As we celebrate 20 fantastic seasons at Cyrano’s Off Center Playhouse in 2012, it’s fun to look back at our first reviews of our work -- the original production of Eleemosynary in 1992. Eleemosynary is very special, as it was the first independently-produced play at Cyrano's Off Center Playhouse, with a rare reprise during our 20th Anniversary celebratory season in 2012.
Don't feel bad if you can't pronounce "Eleemosynary, " the title of the current production at Cyrano's Off-Center Playhouse. A scientifically unsupportable poll revealed that almost nobody else can either. But that's no reason to feel leery of playwright Lee Blessing's tale of three women. Blessing examines the lives of a mother, daughter and granddaughter, how each woman's choices affect the lives of the others. "Eleemosynary" is an adjective meaning "supported by or dependent on charity." It's one of the words the granddaughter learns in preparation for a national spelling bee, an event she participates in with the hope that it will reconcile her feuding mother and grandmother.
Blessing's dialogue is rife with lovely metaphors. In one monologue the grandmother describes what it feels like to live a life controlled by other people's needs. "It was like an asthma of the soul. I could never take a deep breath of who I really was." Later, when she finds a way to express her nature, she says, "Suddenly a great breath of happiness went down into my lungs."
Cyrano's Off-Center Playhouse's Jerry Harper said the play immediately moved him when he read it last year. "Although on the surface, it's a woman's play, Ifelt that this is something that speaks to men and women, " he said. University of Alaska Anchorage theater student Jim Cucurall had come to him with the play and wanted to direct it. "I just decided at that very moment, this is a wonderful play; we really must do it, " Harper said. The tricky part, he said, was finding the right actress for the granddaughter role. Harper felt that the success of the play hinged on getting that part. So he sat in with director Cucurall on auditions, and in walked one Cortney Carlson, the youngest of the girls trying out.
"She just instinctively went for the right line reading, " he said. "She really fits my definition of an actress." She got the part. It turns out her mother, Carol Carlson, auditioned for the grandmother role and also made the grade. Cortney, 14, is no rank amateur. She almost made the big leagues last year under contract with ABC television. She had a part on the sitcom "Davis Rules, " which stars Jonathan Winters and Randy Quaid. Although she was filmed in several episodes, just before the show went to air, her part was cut. According to her mother, Cortney's agent wanted her to stay in Hollywood and give it another shot. "But she said no, she'd had enough, " said Carol. "With Cortney it really is all about the work, whether it's community theater or working on a set. We were fortunate in that she got paid for every episode. So she's got a nice little trust." The mother|daughter acting team will be joined by Mara Brenner.

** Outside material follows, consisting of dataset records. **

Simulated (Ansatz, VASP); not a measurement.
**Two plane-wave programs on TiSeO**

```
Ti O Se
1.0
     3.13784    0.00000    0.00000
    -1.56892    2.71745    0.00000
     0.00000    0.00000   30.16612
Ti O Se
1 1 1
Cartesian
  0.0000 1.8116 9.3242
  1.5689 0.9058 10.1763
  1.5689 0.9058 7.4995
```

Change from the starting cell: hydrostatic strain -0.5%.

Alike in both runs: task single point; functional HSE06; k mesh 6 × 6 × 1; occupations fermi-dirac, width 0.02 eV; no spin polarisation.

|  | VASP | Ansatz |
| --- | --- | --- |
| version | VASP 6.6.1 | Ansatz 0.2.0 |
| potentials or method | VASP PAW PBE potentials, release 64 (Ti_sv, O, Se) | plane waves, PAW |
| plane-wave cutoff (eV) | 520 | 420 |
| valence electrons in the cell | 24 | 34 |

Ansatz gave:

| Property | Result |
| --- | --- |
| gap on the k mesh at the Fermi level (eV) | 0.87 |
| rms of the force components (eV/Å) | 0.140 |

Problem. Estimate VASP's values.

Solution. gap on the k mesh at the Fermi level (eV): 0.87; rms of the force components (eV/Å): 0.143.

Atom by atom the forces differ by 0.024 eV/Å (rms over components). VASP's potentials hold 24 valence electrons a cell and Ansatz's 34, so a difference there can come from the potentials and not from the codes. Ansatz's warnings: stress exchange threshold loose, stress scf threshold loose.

ELEEMOSYNARY, by Lee Blessing, will be presented by Cyrano's Off-Center Playhouse Thursdays through Saturdays at 8 p.m. and Sundays at 3 p.m. until May 17. Tickets are $12, with a $4 discount for seniors and students. With Mother's Day near, some theater-goers will gladly note an alternative to the traditional Sunday brunch. The current production of Lee Blessing's "Eleemosynary, " presented by Cyrano's Off-Center Playhouse, provides a provocative and insightful examination of relationships between mothers and daughters and grandmothers. Be forewarned, though: While the picture that Blessing paints is often humorous and, in the end, uplifting, his palette contains darker hues than the rosy pinks or pretty pastels that decorate the sentimental cards in the Hallmark bin.
Blessing's play flouts convention in both form and content. His script employs multiple narration, flashbacks and flash-forwards, and even observations from beyond the grave to create a brutally honest portrait of three women connected by blood, spirit and, for the most part, a curious, unspoken need for one another.
Blessing's eccentric collection of females shatters the traditional warm, fuzzy notions about motherhood, child-rearing, education and success. In Blessing's world, none of these sacred cows escapes unscathed. Mothers do not always love their daughters or want what's best for them. Daughters sometimes run away from home. Sometimes mothers run away from home, too. Worse yet, when their parents' dreams turn out to be hollow, daughters fulfill their mothers' wildest expectations and become monsters.
Fortunately, Blessing brings his audience back from the brink through the character of Echo, the pubescent granddaughter played by Cortney Carlson. Echo's success is of a higher order: She discovers and demands the love that her mother, Artie (Mara Brenner), is unable to show or give. This transpires as Echo's grandmother, Dorothea (Carol Carlson, Cortney's mother) lingers nearby, a spirit tethered to a comatose body. Although each of the three actresses creates a fully credible and complex character, young Cortney Carlson, a ninth-grader, turns in the most accomplished performance. The role of Echo demands childlike vulnerability and the backbone for survival, and it tests Carlson's remarkable physical and emotional range. She is totally in control, both as the competitive imp who wins the national bee by spelling "eleemosynary, " and as the adolescent who displays wisdom beyond her years, grasping the meaning of the word and its application in life: charity for others.